Easy steps to reduce discomfort in the office
Most of us spend about 40 hours a week in an office chair. That’s more than the time we spend eating, reading, watching TV, or working out.
So it’s not unreasonable to expect your office to be comfortable.
Certain factors, like the size of your workspace or whether you can see a window, may be out of your control. But there are several simple steps everyone can take to reduce any physical discomfort caused by their office set-up.
1. Create an ergonomic space
Ergonomics is key. Your chair, desk, and keyboard all need to be positioned so you are comfortable and well-supported, no matter how long you sit.
When in your chair, your feet should be flat on the floor, and your knees and hips should be at 90⁰ angles. The arms of your chair should be at a height that keeps your elbows open at an angle of 90⁰ or greater. The lumbar support in your chair should be positioned on your lower back. Your keyboard should be at the same height as your arms, so you are not reaching up to use it.
2. Practice good eyegonomics
Harsh lighting, unadjusted screen brightness, and bad “eyegonomics” can all cause eye strain. And nothing makes your workday more unbearable than that throbbing behind your eyes.
“Eyegonomics” refers to the art of applying ergonomic principles to your eyes. Your eyes should be level with the top of your computer screen, and they should be an arm’s length away from the screens.
Adjust the brightness of your screen to a point where the light is neither burning your eyes by being too bright, nor causing you to strain your eyes by being too dark.
3. Use your muscles
Frequent prolonged sitting is associated with a whole host of illnesses. Many of these are caused by the lack of movement. Staying in the same position for a long period of time allows your circulation to slow, which in turn causes your muscles and your brain to receive less oxygen. This, of course, leads to muscle denigration and a “foggy” head. If you find yourself feeling more and more worn down as the day progresses, the problem may be that you’re not spending enough time in motion.
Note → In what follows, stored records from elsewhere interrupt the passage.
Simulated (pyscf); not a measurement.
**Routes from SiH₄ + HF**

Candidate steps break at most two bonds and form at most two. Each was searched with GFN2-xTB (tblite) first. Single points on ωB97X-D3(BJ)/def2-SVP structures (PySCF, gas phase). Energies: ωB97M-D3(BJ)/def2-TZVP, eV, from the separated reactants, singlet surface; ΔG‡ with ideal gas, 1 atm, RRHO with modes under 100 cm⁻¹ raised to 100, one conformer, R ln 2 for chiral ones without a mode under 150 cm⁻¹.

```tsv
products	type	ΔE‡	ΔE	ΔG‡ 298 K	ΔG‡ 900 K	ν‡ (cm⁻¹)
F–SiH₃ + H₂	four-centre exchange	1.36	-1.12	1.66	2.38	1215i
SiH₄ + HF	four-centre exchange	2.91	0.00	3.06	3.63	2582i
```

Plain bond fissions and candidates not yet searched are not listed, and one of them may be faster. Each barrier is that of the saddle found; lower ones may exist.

Ideally, you should get up and stretch or move around for several minutes every hour. Another practical solution is an office chair that facilitates motion. Chairs with adjustable tilt tension and easily adjustable armrests make it easy for you to stay in motion all day. Your circulation, spine, concentration, and comfort will reap the rewards.
4. Use a footrest
It may sound silly, but elevating your feet even a few inches under your desk can help keep you comfortable all day. By raising your feet, you are forced to sit back in your chair. This ensures that you will feel the full effects of your chair’s lumbar support. It also improves circulation in your legs and can help keep your feet in motion.